As an automotive journalist, I am constantly on the lookout for cool cars to write about. Most of the time I have to work hard to seek them out, but every once in a while the cars seem to find me. This particular car and I keep running into each other, so I knew it was time to write about it.
I first ran into this heavily customized 1951 Kaiser Manhattan at Cars and Coffee in Scottsdale. I saw it again at SEMA 2012 in Las Vegas. Then it popped up on my YouTube subscriptions for Jay Leno’s Garage and the Eastwood YouTube channel. It was just begging to be written about!

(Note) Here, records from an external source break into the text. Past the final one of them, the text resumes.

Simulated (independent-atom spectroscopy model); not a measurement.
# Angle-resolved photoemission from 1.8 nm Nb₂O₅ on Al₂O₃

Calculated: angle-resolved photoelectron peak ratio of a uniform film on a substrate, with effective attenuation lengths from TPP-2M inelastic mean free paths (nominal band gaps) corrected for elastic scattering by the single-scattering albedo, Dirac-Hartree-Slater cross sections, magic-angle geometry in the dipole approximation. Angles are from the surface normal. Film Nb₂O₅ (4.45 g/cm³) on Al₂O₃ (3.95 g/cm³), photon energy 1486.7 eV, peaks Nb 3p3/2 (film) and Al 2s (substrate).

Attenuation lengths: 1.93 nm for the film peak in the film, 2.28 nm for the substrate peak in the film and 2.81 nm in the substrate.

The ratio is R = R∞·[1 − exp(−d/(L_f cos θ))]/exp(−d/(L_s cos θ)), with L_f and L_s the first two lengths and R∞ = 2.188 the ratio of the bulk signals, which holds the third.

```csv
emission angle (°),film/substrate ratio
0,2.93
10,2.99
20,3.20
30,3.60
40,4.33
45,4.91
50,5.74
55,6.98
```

The man behind the car is Keith Charvonia, an industrial designer from Phoenix, Arizona. Keith purchased the car from a friend for $150 and has put 8 years of work into this project. What he has created is something truly original.
It’s got the look of a lead sled Mercury or Cadillac, but the fact that it’s a Kaiser is pretty unique. Even more unique is the fact that Keith transformed this car from a 4-door into a 2-door! Check out his build thread over at Jalopy Journal for photos of the transformation.
He did all the body work himself with a MIG welder and a grinder in his two-car garage. He smoothed and shaved panels and chopped the roof. There was a ton of custom metal fabrication in converting the 4-door sedan into a coupe while making everything fit right and look stock.
Here’s where things get interesting: the original Kaiser chassis and engine weren’t much good, so Keith swapped them out with the chassis and drivetrain from a 1995 Chevrolet Caprice. It’s a low-cost way to get your classic car to handle like a modern vehicle. He notched the Caprice frame when installing the air ride suspension so that it could be slammed to the ground.
The seats and console came from a Ford Thunderbird, but there are some custom touches too. There’s a Vintage Air system to keep cool (essential in Phoenix!) and an AutoMeter gauge has been worked into the stock housing. In the videos, Keith talks about how he heated a piece of PVC and fitted it around the steering wheel.
This is as pure as hot rodding gets. It wasn’t built by a team of professionals in a fancy shop with all the best tools. It was done by one guy working in his garage with basic tools. It handles like a modern car not because of some high dollar custom chassis, but because he stuck it on a Caprice frame. It’s a brilliant solution that really exemplifies the hot rod spirit: doing what you can with what you have. We salute Keith and his awesome car, and we hope we’ll be seeing more of his wonderful creations in the future!